My War with My Fifth Grade Teacher | Teen Ink

My War with My Fifth Grade Teacher

February 12, 2014
By Tony Sun SILVER, Beijing, Other
Tony Sun SILVER, Beijing, Other
6 articles 0 photos 0 comments

I used to believe I lived by Voltaire’s quotation “My job is to say what I think”, but, to be candid, a more appropriate motto would be “My job is to say the opposite of what others think.” I mean, I had, in the five years, at Tsinghua International School, advocated Hume’s skepticism, Democritian materialism, and even Holocaust denial regardless of my personal beliefs. That type of personality has been the most helpful in developing my mental alacrity, logical analysis, and proper usage of evidence which are valued greatly by American culture.

Then, if I have the qualities valued by contemporary Americans, why do I still suffer in this school where the curriculum is fundamentally American? Part of it has to do with my teachers despising that particular personality quirk. The behavior progress report even has a nice name for not being contrarian, “Refraining from peer correction.” But that only a subsidiary issue. By far, the prevailing reason comes from another thing also valued by American culture; that is Collaboration. As nice as, sharing our gifts, ideas, and talents, and working together to solve problems sound, collaboration is as practical as Classical Communism and as helpful as the plague.

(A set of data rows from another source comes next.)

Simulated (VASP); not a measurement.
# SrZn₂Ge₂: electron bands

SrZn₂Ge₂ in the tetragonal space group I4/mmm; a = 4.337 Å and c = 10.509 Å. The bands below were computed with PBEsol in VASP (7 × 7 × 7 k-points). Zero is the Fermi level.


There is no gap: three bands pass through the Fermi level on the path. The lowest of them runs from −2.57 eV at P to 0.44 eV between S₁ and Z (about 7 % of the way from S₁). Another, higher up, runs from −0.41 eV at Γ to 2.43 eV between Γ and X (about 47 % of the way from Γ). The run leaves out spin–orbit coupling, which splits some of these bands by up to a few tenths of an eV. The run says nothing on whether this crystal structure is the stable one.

No, to those who accuse, I do not abhor collaboration because it is at odds with my mental belligerence. It is because of the human inclination to defer tasks to others whenever possible. So when a teacher begins saying “Look how nice I am, I am actually giving you less work because each of you only needs to do half of it“, I wonder if America’s debt and the War on Terror would be over if students ran the public institutions.

I still recall the day my ambiguity towards group work and collaboration collapsed and I joined the resistance against its overwhelming and malevolent sphere of influence. But tensions were building ever since I entered this school. Those two things were like the clouds that block the sun, or the mire that traps anyone foolish enough to cross it. That is, the classwork I could finish in ten minutes took me an hour because I had, in the words of my fifth grade school teacher, to help my teammates who aren‘t exactly Einstein and Mozart.

If collaboration is my enemy who tortures may by the day and by the hour, then my fifth grade teacher, Jeremy Scaramuzzi, whom we refered to as „“the coffee dude“, would be its leader, organizer and commander. He was the one who pitted me against that hydra. He was the one who utilized collaboration to its greatest potential by placing me with the most redundant people. In fact, by that fateful day in which I began hating collaboration, which was only in the middle of the school year, I was forced to face collaboration no less than 354 times. As I have learned also that day, the hard way, Jeremy hid a mind of Napoleon and Tamerlane behind his warm exterior of smiley-faced doors and cute guinea pigs. He was able to entice me to make a very foolish move and then punish me accordingly somewhere in a schoolday schedule populated by Mesoamerican human sacrifice rituals, Orwellian propaganda promoting groupwork, and then doublethink. In other words, we had a schedule of morning meeting, the typical classes, and then afternoon meeting.

It happened like this; at the beginning math class Jeremy said “Today you will do a project“

I was praying “Oh please not in groups“.

“in groups“ Jeremy continued.

“Oh please not a poster“

“You have to do a poster.“

Oh yes, that was probably when I got wind that this wasn’t going to be an enjoyable class. But then, one can always hope for the better. “Oh please don’t put me with Emily and Eric“, I continued hoping

“And Tony,“ Jeremy said, “You‘re going to be with Bob and Joe.“

You see his genius? By assigning a group poster, and by assigning me with two completely redundant people, one who smells like the less refined places of Beijing, I had an ideal circumstance of messing around and not doing my work. Thus, I ran around in circles trying to avoid that disgusting groupmate who did a spectacular job cooperating by chasing me around.

Jeremy in concord with his plan, caught me and told me to sit in a corner. When I opened my mouth to explain he said the most ridiculous and injust words a teacher can possibly say, “I don’t even want to hear your explanation. Your going to have a talk with Debbie Kurtzburg, the primary director, again.“ That, a kangaroo trial, was a violation of the Declaration of the Rights of the Man and Citizen.“

I was still shaken when I walked back from that torture session. To my great surpise, they finished the poster without my help. Yes, you would think that after this revelation and two and a half more years of more groupwork, I would have not only recognized its value, but also become a master at it. But, as God is my witness, that has never happened, yet. I might have reconciled with Jeremy and the 5th grade and even recognized their importance, but collaboration is still the cloud that blocks the sun and the mire that traps anyone foolish enough to cross it. Alas, I gues s I am more of the person who eats freeze-dried noodles while checking Weibo than the sociable American erudite. “So be it“, I say, I, after living all these years in Beijing, prefer its ridiculous translations and Oriental toilets to America’s blind men tramping of into the forest with Tommy guns and Terminator-governors.